The day before I voted, I looked to see what the world thought about our 2024 election and came across this story.

“‘I just want what the white people have’ – what happened to Cynthia’s dream in South Africa?” This was the headline of an online BBC article and video on the South African election. On the eve of the 1994 election, a sympathetic BBC journalist, Fergal Keane, interviewed a poor black woman, Cynthia Mthebe. 30 years later, he went back to find her in Klipgat, a rural village (in the North West, I think) to ask her how her life had improved under ANC rule. Not much, she said. She was not going to bother to vote this time. She is now 78 years old, blind, as poor as ever, and none of her children have got jobs.
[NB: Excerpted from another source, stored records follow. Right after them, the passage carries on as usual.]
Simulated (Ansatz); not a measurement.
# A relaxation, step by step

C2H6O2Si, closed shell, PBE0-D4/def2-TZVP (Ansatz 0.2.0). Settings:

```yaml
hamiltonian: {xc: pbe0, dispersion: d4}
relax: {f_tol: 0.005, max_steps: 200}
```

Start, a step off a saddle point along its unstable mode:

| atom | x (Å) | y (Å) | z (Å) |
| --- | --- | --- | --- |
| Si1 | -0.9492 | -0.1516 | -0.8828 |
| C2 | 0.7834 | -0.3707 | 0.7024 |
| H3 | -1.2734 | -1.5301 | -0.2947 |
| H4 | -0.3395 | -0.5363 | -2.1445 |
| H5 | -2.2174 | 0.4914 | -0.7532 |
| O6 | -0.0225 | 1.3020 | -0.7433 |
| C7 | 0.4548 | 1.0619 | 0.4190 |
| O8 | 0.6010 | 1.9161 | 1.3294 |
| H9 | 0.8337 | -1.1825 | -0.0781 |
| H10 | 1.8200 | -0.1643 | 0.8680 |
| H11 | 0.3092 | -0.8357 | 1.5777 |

Her wish, to have what white people have, is deep. It could have two interpretations: to have the assets of white people or to be like white people; to have the houses, cars, services, money, and education of white people or to have the light skin, straight hair, languages, and culture of white people. There is a vast difference between the two aspirations, and understanding it is essential to solving the white-black racial problems of the world. For the purposes of discussing South African elections, I assume she meant the former. And I am pretty sure that this is what most black people were wanting as they voted on 27 April 1994 and 29 May 2024.

I voted in both, in Richards Bay in 1994 and in Sunnydale, near Fish Hoek, in 2024. My voting experience was the same in both: cheerful, safe, and friendly. On Wednesday, I stood in a genial queue for just over an hour, went through the electoral process quickly and efficiently, and voted in a most satisfying way. I had been scared I might be baffled by the third ballot paper, which I had been warned was complicated. It wasn’t at all; it was so clear and simple that even I could understand it. I enjoyed voting on 29 May. A lot of people did not.

Shambles

Apparently the voting in many places in the country was a bit of a shambles. The normally efficient Independent Electoral Commission (IEC) stumbled badly this time. The electronic system for verifying voters’ identity and address failed often, the electoral staff were not properly trained and sometimes downright unhelpful, and there were blunders everywhere. At first we were told that the long queues were because of an exceptionally high turnout. But in fact the turnout (58.5% at the time of my writing) was lower than in 2019 (66.1%). The long queues were because of IEC incompetence. Some people queued for six hours. Some people could not vote at all.

However horrid this might have been for many people, it was overshadowed in the broad scheme of things by the fact that these elections were fair, honest, and transparent. Nothing was hidden from anyone. In Zimbabwe in 2008, when the counting first revealed that Robert Mugabe’s ZANU-PF party had been thrashed, the results were kept secret for weeks (giving time for Mugabe to mount a campaign of violence and terror against his electorate and to appeal to the South African government to help him stay in power). Here the ANC’s losses were reported to everyone the moment they had been counted.

There might have been grumbles from ANC leaders, such as Gwede Mantashe blaming its losses in KZN on Zulu tribalism, but nobody from the ANC ever questioned the legitimacy of the vote or the fact that it will surely lose their absolute majority. This 2024 election has shown the depth of South African democracy.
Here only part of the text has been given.